There exists in social psychology a well-documented phenomenon called the false-consensus effect – a natural tendency for people to think that their beliefs and values are more widely-held than they actually are. It explains, perhaps, why the data I’m about to present will shock many readers.
Last week’s once-in-a-parliament publication of the British Election Study’s (BES) 2017 random probability survey provides us with one of the most reliable barometers of public, across a wide range of topics.
Views that can be characterised as left-of-centre in an economic sense (in terms of the size and role of the state) are relatively popular. For example, 63 per cent disagreed or strongly disagreed that “ordinary working people get their fair share of the nation’s wealth”, while 89 per cent thought that “putting more money into the health service” was very or fairly important.
But on other issues – the so-called “open versus closed” axis – much of the data will make far more difficult reading for progressives. Though no executions have taken place in Britain since 1964 – coincidentally the year of the first BES – 51 per cent either agreed or strongly agreed that “for some crimes, the death penalty is the most appropriate sentence”.
Those backing measures to promote equality for ethnic minorities are themselves in a minority, with 56 per cent thinking that “attempts to give equal opportunities to black people and Asians in Britain” were either about right currently, or had already gone a little too far or much too far.
And although the percentage taking the view that “too many immigrants have been let into this country” had fallen by 10 points since 2015, at 62 per cent it remained a large majority, and even represented a substantial minority (38 per cent) among 2016 Remainers.
On the topical issue of gender equality, 51 per cent of people didn’t think “attempts to ensure equality for women” needed to go further, within which an increased percentage (12 per cent, up 2 points from 2015) thought that they had already gone too far or much too far.
Though question formats and wordings are always the subject of debate, this, essentially, was public opinion in Great Britain in 2017.
Because the BES prioritises accuracy over speed, its fieldwork predates the #MeToo movement. But in recent conventional polling for the BBC, 39 per cent, including 34 per cent of women, told ComRes that it had gone too far – not majorities, but nevertheless eye-catchingly strongly opposition to a movement against sexual assault and harassment. For comparison, polls have found that the percentage of women identifying as feminists ranges from a similar share of around 1 in 3, down to fewer than 1 in 10, depending on methodology and question wording.
It is worth noting how sharply these views diverge from those within liberal circles, where the consensus is instead that men, white people and non-immigrants are intrinsically privileged and that much more needs to be done to address the situation.
The illusion that liberal viewpoints on these issues are “mainstream” may be reinforced by social media, which the BES separately shows is wildly unrepresentative of the wider population – with a strong left-of-centre and socially liberal lean – and to an even greater extent than in 2015.

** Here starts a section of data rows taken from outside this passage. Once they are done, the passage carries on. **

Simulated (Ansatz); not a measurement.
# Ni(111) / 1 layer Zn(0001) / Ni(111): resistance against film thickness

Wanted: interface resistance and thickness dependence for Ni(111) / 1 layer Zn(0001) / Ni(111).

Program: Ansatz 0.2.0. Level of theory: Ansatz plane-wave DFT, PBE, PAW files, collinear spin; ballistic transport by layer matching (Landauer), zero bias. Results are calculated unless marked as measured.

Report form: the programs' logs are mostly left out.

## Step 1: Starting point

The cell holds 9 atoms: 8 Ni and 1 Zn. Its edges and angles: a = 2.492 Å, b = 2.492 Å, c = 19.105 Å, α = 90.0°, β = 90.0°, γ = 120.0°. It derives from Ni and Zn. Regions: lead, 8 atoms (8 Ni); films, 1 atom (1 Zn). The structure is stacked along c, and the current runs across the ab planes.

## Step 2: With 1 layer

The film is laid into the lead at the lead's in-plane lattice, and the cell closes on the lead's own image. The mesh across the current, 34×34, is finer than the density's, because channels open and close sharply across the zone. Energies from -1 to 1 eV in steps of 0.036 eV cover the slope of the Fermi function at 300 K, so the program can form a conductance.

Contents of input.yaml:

It is also worth reconsidering, in the light of this data, the anger and resentment expressed in focus groups and on doorsteps about such prevalent socially conservative views being painted as bigoted, extreme or niche, when they are in fact held by majorities of British adults. Indeed, resentment aside, such characterisations may also misunderstand the attitudes in question. Many will oppose racism and sexism, but feel that equality has already been achieved – a view which, however disputed it may be by liberals, is semantically not the same as opposing equality itself.
These findings have a number of implications. For those of us who write or broadcast from a neutral perspective, but who live in urban areas, are surrounded by university graduates, diverse communities and people of below median age, and who are social media users (all of which are predictors of liberal attitudes), they are an important reminder that the values of those around us are not typical. What is accepted as a strong consensus in filter bubbles may in fact be anything but, and this arguably deserves greater consideration when thinking about impartiality.
For liberals, they highlight the need to broaden support and make the case for their values, and illustrate the trap of believing a liberal majority already exists on all issues and that further progress is impeded only by vested interests. The reality is that reintroducing capital punishment is relatively popular with the public, while pro-diversity measures and high levels of immigration are not. Repeatedly pushing through societal change risks being counterproductive in the long run if it does not enjoy popular support.